It’s one problem after another for passenger trains on the Warrnambool line. First, the line had to be closed because of a signal fault and since trains have resumed, at least half have been late by between 11 and 38 minutes in the past 11 days.
The lack of investment by governments of both political persuasions mean our services really are at the end of the line in terms of funding and priorities.
For more than 15 years, patrons and civic leaders have called for upgraded track and rolling stock. While the previous Liberal government invested in a passing loop to open the door for a fourth daily return service, it is unlikely we will ever see the track improvements that would enable faster, more modern trains on the line.
It is stunning that patronage has risen in recent years when the service has been so far off track. But the numbers underline the service’s importance.
The region needs an efficient and on-time service but it’s impossible for patrons to have confidence they will get to their destination as planned when trains regularly run late or are replaced with buses.

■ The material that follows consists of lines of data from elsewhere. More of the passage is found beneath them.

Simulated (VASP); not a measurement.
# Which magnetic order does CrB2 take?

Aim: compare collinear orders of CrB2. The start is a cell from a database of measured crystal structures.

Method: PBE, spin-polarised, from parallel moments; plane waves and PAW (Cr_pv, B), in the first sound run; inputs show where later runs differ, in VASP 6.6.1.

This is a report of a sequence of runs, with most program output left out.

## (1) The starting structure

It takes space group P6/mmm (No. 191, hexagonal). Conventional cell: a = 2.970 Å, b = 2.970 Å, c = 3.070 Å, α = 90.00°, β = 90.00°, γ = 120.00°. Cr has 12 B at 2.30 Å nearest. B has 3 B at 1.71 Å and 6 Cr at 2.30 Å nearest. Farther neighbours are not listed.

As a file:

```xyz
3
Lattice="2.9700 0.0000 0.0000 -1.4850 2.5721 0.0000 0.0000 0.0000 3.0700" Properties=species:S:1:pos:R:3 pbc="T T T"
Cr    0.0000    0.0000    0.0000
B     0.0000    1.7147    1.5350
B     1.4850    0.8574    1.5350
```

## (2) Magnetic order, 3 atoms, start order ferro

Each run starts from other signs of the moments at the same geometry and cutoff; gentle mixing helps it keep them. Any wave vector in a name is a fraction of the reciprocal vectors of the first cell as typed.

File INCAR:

This week it emerged there are speed restrictions at level crossings with limited line of sight. And union members have also slapped a 100km/h speed limit on trains between Waurn Ponds and Warrnambool. With timetables based on a 115km/h limit, it’s no wonder the trains are late.
Transport Minister Jacinta Allan and operator V/Line need to come clean. The first step needs to be an assessment of the state of the track, level crossings and rolling stock. They need to then identify what needs to be done to bring the line and services up to 21st-century standards, the cost of improvements and timeline for implementation.
The public needs answers.
Why can’t the issues be rectified so trains can run at usual speeds? If they can be fixed, when is that likely to happen? Is there a plan?
Ms Allan and the government have promised the long-awaited fourth daily return service from early next month. That will address some of the crowding and flexibility issues around scheduling concerns, but it won’t help punctuality.
Our rail service is broken and it desperately needs fixing.
Ms Allan has an opportunity to get it back on track and hopefully she can, speedily.
Sadly, the pace of change in recent years has been slow going – just like our trains.